CONCORD — The New Hampshire Legislature’s failure to override Governor Chris Sununu’s veto of a bill designed to set scientific criteria for the siting of solid waste landfills does not mean that the issue is dead. An Amherst representative has refiled the bill for the next legislative session.

The representative, Democrat Megan Murray, said, “What this piece of legislation is asking for is to simply require a groundwater study so that the science follows first, and then the siting comes after.”

The original bill, HB 1454, sponsored by Representative Edith Tucker (D-Bartlett), passed both the House and Senate before Sununu vetoed it. It would replace the current 200-foot setback requirement for new landfills with a setback based on hydrogeological studies of the soil and bedrock below. The landfill would have to be sited where polluted water would not reach a major water body for five years, giving the operator and the state time to remediate the problem before it contaminates rivers and lakes.

In his veto statement, Sununu said the bill was unnecessary and that it would likely “curtail landfill development in the state and lead to New Hampshire’s waste to be transported out of state, creating higher costs and property taxes for our citizens.”

“New Hampshire’s landfill regulations are already rigorous and robust,” Sununu said. “According to the DES, there is no data indicating that the lined landfills currently operating and adhering to our regulations in the state are adversely affecting our state’s waterways.”

Senator James Gray (R-Concord) said current regulations allow a landfill operator to pump off leachate and figure out what the problem is. There are chemicals that can line a leaking pipe while it is still under the ground.
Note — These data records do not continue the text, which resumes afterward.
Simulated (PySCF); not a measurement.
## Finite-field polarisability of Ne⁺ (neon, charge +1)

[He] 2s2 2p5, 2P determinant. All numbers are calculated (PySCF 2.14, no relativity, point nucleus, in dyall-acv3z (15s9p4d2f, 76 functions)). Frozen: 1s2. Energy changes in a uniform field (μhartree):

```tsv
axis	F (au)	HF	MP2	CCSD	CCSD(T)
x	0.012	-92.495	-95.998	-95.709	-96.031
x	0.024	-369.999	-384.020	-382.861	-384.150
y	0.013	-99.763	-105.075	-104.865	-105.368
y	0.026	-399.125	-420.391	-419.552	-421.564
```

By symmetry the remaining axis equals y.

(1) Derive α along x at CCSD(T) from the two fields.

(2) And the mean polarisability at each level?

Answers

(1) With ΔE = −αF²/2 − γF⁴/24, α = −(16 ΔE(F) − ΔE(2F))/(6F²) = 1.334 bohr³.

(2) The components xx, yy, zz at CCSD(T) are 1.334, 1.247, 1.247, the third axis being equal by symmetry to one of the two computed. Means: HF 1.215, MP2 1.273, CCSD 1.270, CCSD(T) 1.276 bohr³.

“So all these people that say liners leak, well, can you repair the liner?” Gray asked. “Can you keep pumping the leachate off such that the leachate level never gets to an area where there is a hole in the liner, and can that hole be fixed?”

Adam Finkel of Dalton, a professor of Environmental Health Sciences at the University of Michigan School of Public Health who formerly helped to run a federal regulatory agency and assisted in drafting HB 1454, said, “We wouldn’t be here talking about 200 feet if they had to monitor the groundwater every five seconds.”

The state requires monitoring only once every six months. Referring to the proposed landfill near Forest Lake State Park that prompted the legislation, Finkel said, “I don’t what you would do if you were 200 feet away from a lake [with groundwater flowing] at 16 feet per day. I don’t know that there’s enough energy in the state to run a turbine that would pull that plume away from the water body fast enough.”

The whole point of the bill, he said, is to provide five years “so that there’s a sliver of a chance to find, fix, and repair” a leak.

He noted that original bill, based on a similar law in Maine, had been modified at the industry’s request to include other provisions from Maine that allowed a shorter setback if the operator installed certain mitigation measures.

“It was made known to us that industry wanted that, and we gave them exactly what Maine has,” Finkel said.

Asked if there are other modifications that could be incorporated into the new bill to satisfy those who voted against it, Finkel noted that the Granite State’s setback requirements are already the weakest in the Northeast.

“Could the legislature weaken the bill? I don’t know how,” he said. “The five years could be five minutes away from a lake, but I don’t see it getting weaker. Could it be stronger? Is sure could. … Could they be monitoring the groundwater more often? Should they be required to monitor PFAS which they aren’t right now? Yeah, but people would complain and say, ‘Don’t these people get it? It was vetoed in its present form. Why are they making it stronger?”

Murray said, “We feel that our position was a very strong bipartisan position in the House, so while there may be small, minor edits and things like that, I am not entirely sure where that process would go.”

Representative Richard Littlefield (R-Laconia) was among those supporting HB 1454. “[P]rotecting 64 state parks from future landfill contamination … saves our land, our lakes, and massive amounts of tax dollars long term,” he said wrote in an op-ed piece for the Laconia Daily Sun.

The House supported the veto override, 256-65, but it had a single majority vote in the Senate (12-11), where a two-thirds vote was necessary.

Murray pointed out that the bill also saves money for developers by having them do the research on site suitability at the start of a project, before they have sunk a lot of money into it.

“It gives folks the opportunity to do the background work ahead of time, before things would get too far down the road,” she said.

Finkel offered an illustration of what a landfill leak could mean.

“People think about, you know, a dripping faucet,” he said. Instead, leachate from a landfill the size of the one proposed for Dalton would fill the 200-acre Forest Lake between two and seven times, Finkel estimated.

“What about Winnipesaukee?” he asked. “If all of that stuff came out all at once, you’d add four inches to the entire lake from one landfill.”

Murray said, “You only get one shot with your water sources and, as with other situations, once those water sources are compromised, it’s very hard to undo what’s been there.”

Her involvement with solid waste issues began when, as a parent, she became aware of how many toys and materials could not be donated or accepted for recycling.

“A large portion of those kid-related items end up in landfills,” she said.

She was named as clerk of the Solid Waste Study Committee in 2018-2019 and was part of a bipartisan group of legislators who started examining the scope of the problem of regulating waste. The committee’s report to the legislature, which was published on the General Court website, contained several recommendations, including the formation of the Solid Waste Working Group that is now assisting the Department of Environmental Services in updating its policies and completing a new Solid Waste Plan, to be released on October 1.

“In my opinion, no matter what side of the aisle you’re on, what we do with our waste is something we all end up having to deal with,” Murray said.